Sean Harper, CEO, Kin InsuranceWelcome to our Meet the CEO series of brief interviews with Activate portfolio company leaders. This interview features Kin Insurance CEO Sean Harper. Kin provides simple and affordable coverage to homeowners facing the challenges of climate change. Kin’s competitive edge lies in its advanced and nimble underlying data infrastructure—by analyzing thousands of data points about each property, Kin can accurately assess risks and identify homes that are most resilient to extreme weather.

Sean has a background in management consulting and venture capital and is a serial entrepreneur with a software background. He founded FeeFighters.com, a payment platform acquired by Groupon, where he then managed the Breadcrumb payment platform.

After the challenge you’re currently addressing, what is the second most important challenge facing the world right now?

Sean: The second most important issue facing the world right now is people and governments are overleveraged. We will need to make major investments as a society and species to adapt to weather volatility. Federal, state and local governments, and households, are all too leveraged to afford such investments.  

This is especially problematic for younger generations because they will face ever greater weather volatility with ever fewer resources to fund adapting to that volatility.

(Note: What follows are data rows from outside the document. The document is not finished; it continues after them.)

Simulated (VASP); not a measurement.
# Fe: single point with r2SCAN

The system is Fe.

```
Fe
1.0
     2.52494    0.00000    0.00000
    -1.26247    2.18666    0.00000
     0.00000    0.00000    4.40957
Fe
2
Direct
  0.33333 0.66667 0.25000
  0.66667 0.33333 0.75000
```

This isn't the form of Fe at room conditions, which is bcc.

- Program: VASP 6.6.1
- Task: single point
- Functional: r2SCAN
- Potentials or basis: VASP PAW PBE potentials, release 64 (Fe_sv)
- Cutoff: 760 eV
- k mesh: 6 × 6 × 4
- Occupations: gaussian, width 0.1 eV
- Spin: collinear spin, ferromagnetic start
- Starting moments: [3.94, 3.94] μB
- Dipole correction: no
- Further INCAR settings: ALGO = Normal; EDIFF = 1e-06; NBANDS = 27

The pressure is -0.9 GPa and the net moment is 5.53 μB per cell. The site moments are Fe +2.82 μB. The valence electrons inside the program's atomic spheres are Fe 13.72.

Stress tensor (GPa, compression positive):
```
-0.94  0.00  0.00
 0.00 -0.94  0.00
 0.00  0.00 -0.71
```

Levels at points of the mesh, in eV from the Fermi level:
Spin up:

When seeking investment, what’s the most important piece of advice you’d offer to companies like yours?

Sean: If you’re a company like ours looking for investors, my best advice is simple: obsess over your fundamentals and make sure your unit economics are rock solid. These are the keys to building a business that actually lasts. 

You have to know exactly how much you’re making on each sale, and that number needs to be good before you even think about growing fast. If you’re not making money on the basics, scaling up will burn through cash and could blow up your whole business. 

We’ve all seen companies try to grow with negative or just-barely-positive unit economics. In some cases that was intentional—they thought scale efficiencies, network effects, or something else would improve their unit economics as they grew. In some cases, the companies themselves and their investors didn’t understand their own unit economics and that scaling was unintentional. Neither is good.

What motivated you to try to solve the complex challenges your company is addressing?

Sean: I’ve always been interested in financial services because it’s such an important part of people’s daily lives and because it’s inherently a technology/data business.  

I want to have a large positive impact on the world and I’ve been drawn to technology since I was a little kid. It’s always been a part of me. There isn’t a lot of technological innovation in financial services and I think that’s a problem that makes peoples’ daily lives worse.  

After I sold my last company, which was in payments, I was looking for a part of the financial services industry that was lagging in terms of how they were both delivering and manufacturing the product.

Homeowners insurance was a logical target because it’s becoming an increasingly important part of people’s daily lives as weather volatility increases. It’s also very wasteful. It’s quite common for 30-40% or more of customers’ premiums to go to a combination of insurer profit and insurer expenses, a big part of which is the cost associated with a large volume of infrequently used local insurance offices. That means a significant portion of the money you pay for homeowners insurance isn’t directly providing value to you as the consumer.  

The risk analysis and pricing is also very unsophisticated because it’s all based on agent-provided input data, which isn’t as accurate.   

When I spoke to homeowners in areas hit hardest by weather volatility, their interest and engagement in home insurance products was just on a whole different level. Whether we were talking to someone in Tahoe, Houston, or Tampa, they weren’t just interested. They wanted to tell us their whole story about the troubles they’d faced. It was clear there was a huge customer need.

If you weren’t in your current job, what would you be doing?

Sean: If I wasn’t doing what I’m doing now, I’d want to be in public service. A Wisconsin native, I currently split my time between Wisconsin and Illinois and have a lot of affinity for the state. I think I could chart a path to improve the state’s economic prosperity and help Wisconsin residents achieve an unparalleled standard of living.  

Our politics is a polarized mess right now. I strongly believe we need more of a centrist platform, where we focus on our areas of agreement rather than our areas of disagreement. We also need leaders who both understand economics AND care about people. Wisconsin, as a very purple state, would be an ideal starting point for such a platform. 

Why did you choose to partner with Activate Capital, and what has your experience been working with our team?

Sean: We chose to partner with Activate Capital because of their conviction in our mission. Sure, there were parts of our business they didn’t know much about initially, but they really leaned in to learn, and they dug in and learned fast. That was cool to see. It felt right.

The key things for us with investors are conviction and understanding. We are doing something big, and there will be bumps in the road so you need investors with conviction in the same way you need employees with conviction. We are all on the same team.

But conviction needs to be coupled with understanding. An investor with conviction who doesn’t understand the details of what we are doing will be distracting and create misalignment.

Activate has also been a big help with raising capital when we needed it, and they’ve been a productive, not distracting, presence in the boardroom.